Fingar, Uneasy Partnerships: China's Engagement with Japan, the Koreas, and Russia in the Era of Reform, 2017

Thomas Fingar's book was reviewed by Steven Jackson and published by H-Diplo. Republished here via Creative Commons license.

Print
Thomas Fingar.  Uneasy Partnerships: China's Engagement with Japan,
the Koreas, and Russia in the Era of Reform.  Studies of the Walter
H. Shorenstein Asia-Pacific Research Center Series. Stanford
Stanford University Press, 2017.  264 pp.  $27.95 (paper), ISBN
978-1-5036-0196-3; $90.00 (cloth), ISBN 978-1-5036-0141-3.
 
Reviewed by Steven Jackson (Indiana University of Pennsylvania)
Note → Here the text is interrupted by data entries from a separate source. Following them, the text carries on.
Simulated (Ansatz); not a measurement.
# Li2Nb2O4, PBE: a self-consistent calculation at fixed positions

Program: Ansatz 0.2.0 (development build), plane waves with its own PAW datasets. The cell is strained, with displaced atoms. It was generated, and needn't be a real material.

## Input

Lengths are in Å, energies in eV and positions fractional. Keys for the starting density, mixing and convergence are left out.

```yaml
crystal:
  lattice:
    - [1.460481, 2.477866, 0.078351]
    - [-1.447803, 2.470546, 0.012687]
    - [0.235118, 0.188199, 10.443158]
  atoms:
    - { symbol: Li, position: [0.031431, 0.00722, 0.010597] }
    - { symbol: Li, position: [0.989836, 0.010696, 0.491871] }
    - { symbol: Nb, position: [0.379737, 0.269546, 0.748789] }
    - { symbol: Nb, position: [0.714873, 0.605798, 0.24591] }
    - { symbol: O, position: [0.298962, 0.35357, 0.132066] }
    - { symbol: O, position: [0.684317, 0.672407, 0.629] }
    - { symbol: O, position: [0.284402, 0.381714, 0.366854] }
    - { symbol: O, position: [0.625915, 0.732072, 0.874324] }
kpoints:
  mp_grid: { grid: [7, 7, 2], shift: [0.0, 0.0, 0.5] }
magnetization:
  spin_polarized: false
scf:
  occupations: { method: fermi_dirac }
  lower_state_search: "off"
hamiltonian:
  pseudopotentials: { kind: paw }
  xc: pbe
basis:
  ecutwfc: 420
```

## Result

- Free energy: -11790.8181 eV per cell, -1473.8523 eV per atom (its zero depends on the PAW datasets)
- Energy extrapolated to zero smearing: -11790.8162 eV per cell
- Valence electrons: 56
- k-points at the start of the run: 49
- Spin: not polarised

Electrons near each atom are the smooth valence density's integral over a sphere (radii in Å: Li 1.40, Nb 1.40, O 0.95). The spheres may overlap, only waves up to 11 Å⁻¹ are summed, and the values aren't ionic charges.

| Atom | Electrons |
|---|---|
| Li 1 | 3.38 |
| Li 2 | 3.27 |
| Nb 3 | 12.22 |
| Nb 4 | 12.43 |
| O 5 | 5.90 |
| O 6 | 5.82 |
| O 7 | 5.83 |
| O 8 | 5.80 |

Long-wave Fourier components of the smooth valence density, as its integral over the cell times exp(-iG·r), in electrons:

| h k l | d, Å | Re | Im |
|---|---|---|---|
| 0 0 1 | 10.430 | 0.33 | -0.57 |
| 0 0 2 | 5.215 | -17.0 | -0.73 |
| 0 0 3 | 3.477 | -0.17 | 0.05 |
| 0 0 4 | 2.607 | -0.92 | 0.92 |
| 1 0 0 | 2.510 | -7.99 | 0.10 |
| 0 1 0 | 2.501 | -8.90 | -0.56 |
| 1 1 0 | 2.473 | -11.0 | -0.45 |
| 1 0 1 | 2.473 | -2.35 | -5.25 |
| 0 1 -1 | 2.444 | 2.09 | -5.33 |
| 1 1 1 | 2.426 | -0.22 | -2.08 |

Published on H-Diplo (February, 2018)
Commissioned by Seth Offenbach
 
The cover photo of the book Uneasy Partnerships--the uncomfortable
handshake between Japanese prime minister Abe Shinzo and Chinese
president Xi Jinping at the sidelines of the Asian-Pacific Economic
Cooperation conference in Jakarta in April 2015--captures the book's
argument. Neither man evinces any warmth, but the need to repair the
Sino-Japanese relationship impels minimal effort. Underlying the
strained exchange is a deeply troubled relationship, one of several
in Northeast Asia.
 
_Uneasy Partnerships_ comes out of the Walter H. Shorenstein
Asia-Pacific Research Center at Stanford University's Freeman Spogli
Institute for International Studies. This volume grew out of a 2012
conference in Beijing with many prominent scholars in Chinese and
East Asian international relations speaking freely on China's
relations with its neighbors, and those neighbors' actions and
policies in return. Unlike other books on China's foreign relations,
this one considers how other countries react to China, their
policies, and their options. It is closely related to an earlier
study, also edited by Thomas Fingar, titled _The New Great Gam_e:
_China and South and Central Asia in the Era of Reform_ (2016), which
was reviewed in H-Net by Sumit Ganguly.[1] Like the previous work,
the final chapter of _Uneasy Partnerships_ makes some brief
comparisons to the Central, South, and Northeast Asian relationships.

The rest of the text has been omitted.